Database Constraints
- UUID primary keys: All entities use UUID PKs, preventing sequential ID enumeration attacks.
- Foreign key integrity:
instances.machine_idreferencesmachines.id,network_segments.vpc_idreferencesvpcs.id, etc. - Soft deletes: Most entities use
deleted: TIMESTAMPTZrather than hard deletes, preserving referential integrity and audit trail. - State history limit: Trigger-enforced 250-entry cap per entity on all
*_state_historytables. - Version uniqueness:
controller_state_versionis unique per entity, preventing lost updates from concurrent state transitions.
Authorization Invariants
- Authentication required: All API endpoints require either Basic Auth or OAuth2 (MS Entra). No anonymous access.
- Casbin RBAC: Role-based access control policies are enforced at the handler level. Policy changes require API restart.
- mTLS between services: Inter-service gRPC communication requires mutual TLS. Certificate rotation is managed via Vault.

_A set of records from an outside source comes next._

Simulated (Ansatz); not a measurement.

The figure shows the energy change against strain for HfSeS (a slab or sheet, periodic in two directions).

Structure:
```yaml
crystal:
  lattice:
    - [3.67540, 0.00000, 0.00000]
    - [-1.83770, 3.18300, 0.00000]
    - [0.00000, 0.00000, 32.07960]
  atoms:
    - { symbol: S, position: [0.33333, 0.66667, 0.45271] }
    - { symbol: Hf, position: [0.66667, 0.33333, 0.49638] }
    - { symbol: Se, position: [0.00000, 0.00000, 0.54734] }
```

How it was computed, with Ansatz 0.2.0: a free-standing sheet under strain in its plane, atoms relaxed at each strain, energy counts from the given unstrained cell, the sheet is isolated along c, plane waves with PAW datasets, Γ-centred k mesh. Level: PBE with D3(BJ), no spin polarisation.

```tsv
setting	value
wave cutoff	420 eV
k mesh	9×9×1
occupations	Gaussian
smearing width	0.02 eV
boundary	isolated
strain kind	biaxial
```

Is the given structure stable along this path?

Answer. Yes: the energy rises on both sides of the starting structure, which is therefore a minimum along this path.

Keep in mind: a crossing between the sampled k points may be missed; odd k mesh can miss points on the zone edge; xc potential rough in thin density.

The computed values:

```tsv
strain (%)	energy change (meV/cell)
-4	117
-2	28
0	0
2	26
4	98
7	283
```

- Tenant isolation at VPC level: VPC resources are scoped to
tenant_organization_id. Cross-tenant access is impossible by design.
Concurrency & Consistency
- Optimistic concurrency on state: State transitions check
controller_state_version. If the version has changed since the controller read it, the transition fails and retries. - Single-writer per entity type: Named lock tables (
*_controller_lock) ensure only one controller processes a given entity type's queue at a time. - Stale claim detection:
processing_started_attimestamps allow the system to reclaim work items from crashed controllers (timeout-based). - PostgreSQL transaction isolation: State transitions run within transactions, ensuring atomicity of state + history + side-effect updates.
Idempotency
- State transitions are idempotent: If a controller processes a machine already in the target state, it's a no-op. This is critical for crash recovery.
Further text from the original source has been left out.